This year has proven to be complicated for business leaders, including female entrepreneurs, across the nation. While businesses are making strides toward increasing gender diversity at the executive level, research shows women are still not equally represented as decision-makers in U.S. companies.
The ongoing lack of female executives not only harms the women who are overlooked for these positions, but it also impacts the innovative potential of the businesses they serve. Women are essential to company innovation, and when given a voice in key decisions, they help their team succeed.
Company leaders who include women in the conversation are more innovative and see better results. According to the Center for Talent Innovation (CTI), companies that target female consumers can improve their likelihood of success by 144 percent by tapping even one female employee. The same CTI study found that a “speak-up” culture, where all employees are encouraged to share their opinions, is crucial to unlocking women’s insights.

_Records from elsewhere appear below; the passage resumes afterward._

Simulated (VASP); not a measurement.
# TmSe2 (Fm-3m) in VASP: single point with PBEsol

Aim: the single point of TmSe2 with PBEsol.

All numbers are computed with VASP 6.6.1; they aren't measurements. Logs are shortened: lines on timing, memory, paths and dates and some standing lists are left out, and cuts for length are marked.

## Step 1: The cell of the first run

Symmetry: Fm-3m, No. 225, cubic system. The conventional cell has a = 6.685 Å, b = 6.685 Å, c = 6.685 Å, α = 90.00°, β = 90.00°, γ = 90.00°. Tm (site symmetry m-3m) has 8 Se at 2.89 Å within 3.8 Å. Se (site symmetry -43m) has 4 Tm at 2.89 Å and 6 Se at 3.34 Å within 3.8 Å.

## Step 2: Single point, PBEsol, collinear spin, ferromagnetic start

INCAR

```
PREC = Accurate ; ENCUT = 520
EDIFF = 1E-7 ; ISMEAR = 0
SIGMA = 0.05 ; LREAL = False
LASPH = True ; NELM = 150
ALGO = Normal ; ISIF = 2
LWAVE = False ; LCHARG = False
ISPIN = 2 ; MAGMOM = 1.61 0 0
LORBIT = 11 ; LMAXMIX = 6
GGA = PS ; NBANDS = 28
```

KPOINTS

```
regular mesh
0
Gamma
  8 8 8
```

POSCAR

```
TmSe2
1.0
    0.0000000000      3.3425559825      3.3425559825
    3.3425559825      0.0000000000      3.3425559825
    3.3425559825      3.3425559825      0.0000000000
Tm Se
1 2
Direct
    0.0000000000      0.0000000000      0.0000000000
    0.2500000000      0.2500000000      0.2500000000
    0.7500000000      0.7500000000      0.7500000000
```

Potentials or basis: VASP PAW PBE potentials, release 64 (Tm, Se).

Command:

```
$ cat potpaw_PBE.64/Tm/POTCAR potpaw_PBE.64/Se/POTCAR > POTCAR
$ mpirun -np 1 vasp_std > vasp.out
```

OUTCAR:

It seems obvious companies targeting female consumers should harness female insight for best results, but we continue to see a lack of gender diversity in C-suite and executive-level conversations across most industries. Despite women holding nearly 52 percent of corporate jobs in America reports by the Center for American Progress show only 14.6 percent of executive office positions are held by women.
I have been in the corporate business environment for nearly 40 years and have witnessed firsthand the positive impact a female voice in the C-suite can have on a company’s success. Companies with more gender diversity see higher returns on equity, higher operating results and stronger stock price growth. Companies that do not have women in executive positions are leaving a large pool of talent untapped to the detriment of their businesses.
As CEO of the Women’s Business Development Center (WBDC), I work closely with female business leaders who are making a serious impact on their companies and their communities. Through our efforts to diversify the supply chain and workplace, the WBDC has learned important strategies that companies can utilize to give female business owners and employees an equal role in the conversation.
To ensure you are utilizing the innovative potential of your female employees, you must first ensure your company culture encourages all employees to share their opinion. According to the Harvard Business Review, leaders who make sure women get equal “airtime” in the office are 89 percent more likely than non-inclusive leaders to unleash women’s innovative potential.
Encouraging female employees to share their opinion is not enough. You must make sure you value that opinion. Be attentive as they share their thoughts and ideas, and when an idea could benefit the larger team, make sure to share it in group meetings and give credit where credit is due. Give employees ownership over their ideas and they will feel more confident in their ability to contribute to the team.
Even when you disagree with an employee’s idea or opinion, open communication ensures that you are helping your employees learn and grow. Providing constructive feedback on why you disagree or cannot act on their idea at that time will help them become better professionals. It will also hold you accountable for providing a practical reason why you are passing on an employee idea and ensure underlying gender biases are not the root of your disagreement.
One simple way to track your company’s gender diversity progress is to measure the diversity of your C-suite and make sure it represents your entire company. If 52 percent of corporate employees are women, then at least 50 percent—not 14.6 percent—of executive positions should be held by women. Take steps necessary to guarantee your hiring and promotion practices are not unfairly discriminating against women. You may be surprised by the positive impact these changes can have on your business.
The WBDC envisions a diverse marketplace where all business owners and leaders compete and succeed equally. We help individuals empower themselves within their industry. In the nine-state region we serve, the WBDC provides business coaching, capital lending, business curriculum, seminars and countless other resources to ensure women, minority and veteran business owners and leaders can succeed through every lifecycle of their business.
However, to make certain that the innovative ideas of female business owners and employees are integrated into companies across America, businesses must also take active steps to empower their female employees and make sure they have a voice. It’s time we recognize that when women succeed in the workplace and marketplace, we all succeed.